Lawrence Nannery2013-01-14 18:33:54
I am sorry to address you with what will seem a hostile question, but I want to know the truth, one way or the other: is it true that hudreds of thousands of birds have been killed flying into these giant machines? If so, I do not think the project worth it.


Euro-reporter2013-01-14 20:09:29
I'm not sure if we are talking about hundreds but some have been killed.

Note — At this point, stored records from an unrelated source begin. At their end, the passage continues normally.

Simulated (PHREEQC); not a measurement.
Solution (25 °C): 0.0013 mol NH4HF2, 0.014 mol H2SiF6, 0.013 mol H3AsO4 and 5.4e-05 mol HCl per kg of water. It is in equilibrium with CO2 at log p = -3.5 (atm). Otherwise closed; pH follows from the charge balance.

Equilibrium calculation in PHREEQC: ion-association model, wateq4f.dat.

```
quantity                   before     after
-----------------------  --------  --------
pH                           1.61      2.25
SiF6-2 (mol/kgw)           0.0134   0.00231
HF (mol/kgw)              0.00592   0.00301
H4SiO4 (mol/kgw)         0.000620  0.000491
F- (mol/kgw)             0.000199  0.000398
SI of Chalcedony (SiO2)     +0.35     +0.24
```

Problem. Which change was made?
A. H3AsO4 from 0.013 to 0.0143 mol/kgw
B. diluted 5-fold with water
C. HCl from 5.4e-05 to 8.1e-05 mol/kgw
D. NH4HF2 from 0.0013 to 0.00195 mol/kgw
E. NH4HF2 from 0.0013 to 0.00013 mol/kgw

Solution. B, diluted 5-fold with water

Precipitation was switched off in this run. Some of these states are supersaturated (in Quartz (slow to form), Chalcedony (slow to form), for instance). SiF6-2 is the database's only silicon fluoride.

Leah Sellers2013-01-14 21:27:36
As the Green Winds of Alternative-Energies Shift and Change they are beleagered by a World still determined to be Oil Gluttons and Sacrificial Muttons.
New Gray Wolves are Howling greetings of jubilation to Thy Wolves, Oh Danes. And Police Inspectors of Authority Walk in Righteous Humility and Grace Knowing the Societal Importance of the why's, when's and how's to Apologize, Knowing that they must Bravely and Ethically Admit their wrongdoings, and then Promise Faithfully to Do Better in order not to repeat their Transgressions in order to continue their Growth toward an Enlightened and Enlightening Systemic Society and Culture.
Oh Danes - Dear Brothers and Sisters - you are Universal Role Models for Us All. Thank you !


Emanuel Paparella2013-01-15 11:46:47
Larry, I am no expert on the subject of wind turbo engines vis a vis deep ecology, but ti address your query, as I understand the issue of the killing of birds by wind farms from our local Everglades Sugarland controversy here in Florida, it all depends on where they are located. If they are located in the middle of the Atlantic flyway or the middle of the Everglades, then each turbo can indeed end up harming thousands of birds yearly and the reassuring official statistics of one bird killed per turbo begins to appear a bit deceptive. Which is to say, wind farms may end up contributing to the eventual demise of the Everglades despite the billions of dollars being spent on Everglades restoration to provide habitat for birds at risk. If it all sounds tupsy turvy, so it is. Perhaps you'll concur that the ancient Greeks had it on target: avoid extremes on most issues and practice harmony and moderation, or something like that.


Emanuel Paparella2013-01-15 15:32:14
P.S. The upshot of it all is that Danes are happy people, except for one, Hamlet who is still proclaiming that to be or not to be, that is the question. To be or not to be


Lawrence Nannery2013-01-16 00:37:44
Well, I thank all those of you who have contributed to this question, but the important thing would be to find if anyone is counting, and if anyone cares.